Studying Link Between Climate and Armed Conflict
Climate change—from rising temperatures and more severe heavy rain to drought—is increasing risks for economies, human security and conflict globally. Scientists at the University of Miami (UM) Rosenstiel School of Marine and Atmospheric Science are leading an effort to better assess the climate-conflict link to help societies manage the complex risks of increased violence from a changing climate.
The links between climate and the risk of violent conflict are well studied; however, scientists in varying research disciplines often disagree about the scope and severity of possible climate change impacts. Some of the open research questions are about the links between climate change and violence, including large-scale armed conflict.

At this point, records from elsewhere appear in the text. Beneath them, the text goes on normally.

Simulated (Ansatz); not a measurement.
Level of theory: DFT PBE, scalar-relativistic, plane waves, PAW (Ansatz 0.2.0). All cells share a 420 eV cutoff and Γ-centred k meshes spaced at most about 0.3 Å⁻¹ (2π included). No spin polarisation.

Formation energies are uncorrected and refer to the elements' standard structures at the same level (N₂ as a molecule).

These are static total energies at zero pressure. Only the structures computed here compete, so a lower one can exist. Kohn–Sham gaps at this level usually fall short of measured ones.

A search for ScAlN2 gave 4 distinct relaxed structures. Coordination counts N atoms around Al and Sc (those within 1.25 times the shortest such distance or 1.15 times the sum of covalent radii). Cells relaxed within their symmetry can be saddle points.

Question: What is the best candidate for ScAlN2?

In a new report in Earth’s Future, a group of scholars, with backgrounds including environmental and political science, geography, and economics, analyze the relationship between climate and organized armed conflict to define cross-cutting priorities for future directions of research. In a previous assessment published in 2019 by the group, it was estimated that over the last century between 3 to 20 percent of organized armed conflict risk has been influenced by climate.
According to the authors, priorities for future directions of research include: deepening insight into climate–conflict linkages and conditions under which they manifest; ambitiously integrating research designs; systematically exploring future risks and response options, responsive to ongoing decision making; and evaluating the effectiveness of interventions to manage climate–conflict links.
The study, titled “Directions for Research on Climate and Conflict,” is in Earth’s Future – Volume 8, Issue 7, a journal of the American Geophysical Union.